Of course, by "the arts," people usually mean one particular segment of the arts universe: Classical music, concert dance, serious theater, museum-quality visual art -- in short, all the art forms unable to survive without subsidy. "The arts" are seldom thought to include Buffy the Vampire Slayer, OutKast or The Incredibles.

But in Andy Warhol's hometown, it seems fair to ask whether that distinction is valid. No one has to teach people how to appreciate television, pop music or big-budget movies, and no one worries about their financial well being. But if we're assessing the value of the arts, aren't the same intrinsic benefits -- emotional engagement, intellectual stimulation, sheer pleasure -- as available through The Sopranos as through a staging of Death of a Salesman? What about scrappy, low-budget groups who present challenging art with volunteer labor and little direct subsidy? Should we be subsidizing all arts more? What could nonprofit arts groups learn from their pop counterparts?

Negative feedback on the Ralph Lemon concert prompted the group that presented it, the fledgling African American Cultural Center, to reflect. "A lesson that we learned is that there is real value to preparing people for things that are challenging," says Center spokesperson Heather Clark.

Discussing the benefits of the arts can reveal the surprising in people. Jake Haulk, president of the conservative Allegheny Institute, is a reliable opponent of all things publicly subsidized, and regularly debunks the notion that the arts (alike as sports stadiums) are anything but amenities for those who already live here. But he's also a life-long lover of classical music -- an enthusiasm sparked when, as an 8-year-old North Carolina schoolboy, he saw a symphony on a state-subsidized tour. "It's ineffective to keep creating more and more supply if the demand isn't there," Haulk says. But he'd still back some kind of subsidy for the symphony, which this year received $1 million from the Regional Assets District, the biggest chunk of any arts group. "That's a personal bias," says Haulk. "Great pieces of music are important."

As the culture wars continue to remind us, arts funding also has a political component: Controversial subject matter can scare away dollars. "The minute you take a turn from the normative, that's when you get criticized for being extreme," says Tom Sokolowski, executive director of The Andy Warhol Museum. "[Art] points out things that people who are stressing the norm don't want stressed."

Meanwhile, some fear the arts community's preoccupation with funding for nonprofit groups diverts attention from cultural changes affecting far more people more profoundly. A definition of art that included pop music, for instance, would have raised alarms over the 1996 federal Telecommunications Act, which permitted the consolidation of the radio industry into very few hands. That limits access to art more than the closure of a big-city symphony ever would. Bill Ivey, a former NEA chairman and now director of Vanderbilt University's Curb Center for Art, Enterprise, and Public Policy, suggests arts advocates should also be looking at things like copyright legislation and media-ownership deregulation.
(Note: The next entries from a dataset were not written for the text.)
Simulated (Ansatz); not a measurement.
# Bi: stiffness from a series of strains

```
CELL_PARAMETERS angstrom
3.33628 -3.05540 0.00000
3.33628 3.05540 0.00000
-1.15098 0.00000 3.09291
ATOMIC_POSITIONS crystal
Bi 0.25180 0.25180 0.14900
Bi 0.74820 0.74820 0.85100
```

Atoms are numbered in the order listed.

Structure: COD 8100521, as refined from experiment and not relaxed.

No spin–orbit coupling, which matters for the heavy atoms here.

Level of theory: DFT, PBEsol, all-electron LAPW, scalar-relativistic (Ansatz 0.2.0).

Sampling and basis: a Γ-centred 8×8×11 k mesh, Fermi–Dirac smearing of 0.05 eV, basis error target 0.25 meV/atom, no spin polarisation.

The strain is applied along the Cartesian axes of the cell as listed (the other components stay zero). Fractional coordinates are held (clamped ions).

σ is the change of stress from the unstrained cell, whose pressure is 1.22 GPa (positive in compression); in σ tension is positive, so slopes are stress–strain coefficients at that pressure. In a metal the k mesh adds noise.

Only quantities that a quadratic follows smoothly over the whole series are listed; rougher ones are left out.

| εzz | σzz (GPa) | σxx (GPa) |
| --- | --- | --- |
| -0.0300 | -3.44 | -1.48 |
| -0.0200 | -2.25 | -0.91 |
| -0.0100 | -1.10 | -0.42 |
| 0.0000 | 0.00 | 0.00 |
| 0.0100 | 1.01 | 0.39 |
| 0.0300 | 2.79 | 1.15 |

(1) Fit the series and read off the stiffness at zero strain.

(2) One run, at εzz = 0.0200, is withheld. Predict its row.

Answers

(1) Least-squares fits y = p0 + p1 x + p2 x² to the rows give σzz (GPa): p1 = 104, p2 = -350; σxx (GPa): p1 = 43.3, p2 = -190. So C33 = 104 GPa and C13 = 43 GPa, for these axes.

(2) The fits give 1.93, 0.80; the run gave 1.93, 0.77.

When Rand, for one, alludes to an "arts experience," it explicitly refuses to distinguish between commercial and nonprofit art. "[A]ll of these sectors provide arts experience capable of generating benefits that contribute to the public welfare," the report contends, "whether they take place in a museum, a living room, a classroom or a movie theater." Perhaps wishing to stanch the odor of elitism, many arts advocates also forgo making that distinction.

Yet even in the report's denials, critics still detect the highbrow/lowbrow gap. "I think that's bullshit when they say that," says Greg Sandow. "In the part where they [Rand] review the history of art, I don't see them talking about Hitchcock and Bob Dylan. It's all traditional and high-art stuff."

Sandow is a New York-based cultural critic and composer. He's also the Pittsburgh Symphony's point man for its Symphony with a Splash series, designed to lure younger attendees. Sandow lauds the Rand report for taking on the arts' claim to things such as economic benefits, but thinks its intrinsic-benefits claim is weak, and weaker still when Rand contends those benefits have social spin-offs such as "expanded capacity for empathy."

The problem with "the arts," Sandow says bluntly, is the arts: Sculpture, painting and novels are simply no longer as essential to interpreting who we are as are pop music, film, television, and even fashion. The funding hunt, Sandow says, is "special pleading for people who still think they're more important than they are.

"I like going to movies better than I like going to classical music concerts, because at classical music concerts, I feel I'm inside a bottle," Sandow adds. "Whereas the movies, it's just part of life. Our culture is our culture. ... We have to just break down the old walls and say, 'This is our culture, and we should teach about all of it.'"

Classical music advocates, meanwhile, have "one idea: That classical music can't be allowed to die. Well, we don't know that, do we? Life will go on without classical music." Some arts groups, symphonies among them, will always need subsidies to survive, he acknowledges. But they can earn it by making themselves more relevant: "Every arts organization need to open itself up more to the world."

That's what Sandow hopes he and the Pittsburgh Symphony are doing with Symphony with a Splash. At the April 7 concert and mixer, a volunteer from the audience was recruited to have his head shaved onstage during a performance of Samson & Delilah. "It was such a happy event," says Sandow. "The audience gave it a standing ovation."

Samson isn't a piece Sandow particularly admires, but he says outreach needn't be about dumbing things down. The February Splash was especially challenging, including an atonal composition by Anton von Webern and John Cage's famous 4'33" -- a completely silent piece in three movements whose performance generated fruitful discussion among the attendees, most of who were symphony non-regulars. "The important thing is to engage the audience and not to underestimate them," Sandow says. "You can't say, 'Here's a piece of music you might not like, but you have to listen to it.'"

While Sandow is ideologically unelitist, there's another side of the coin. "The not-for-profit arts offer an alternative, and offer a more serious and deep alternative," says the Heinz Endowment's Sarbaugh. "They need to be given a chance to be experienced." She likes a phrase she once heard: "elitism for everyone."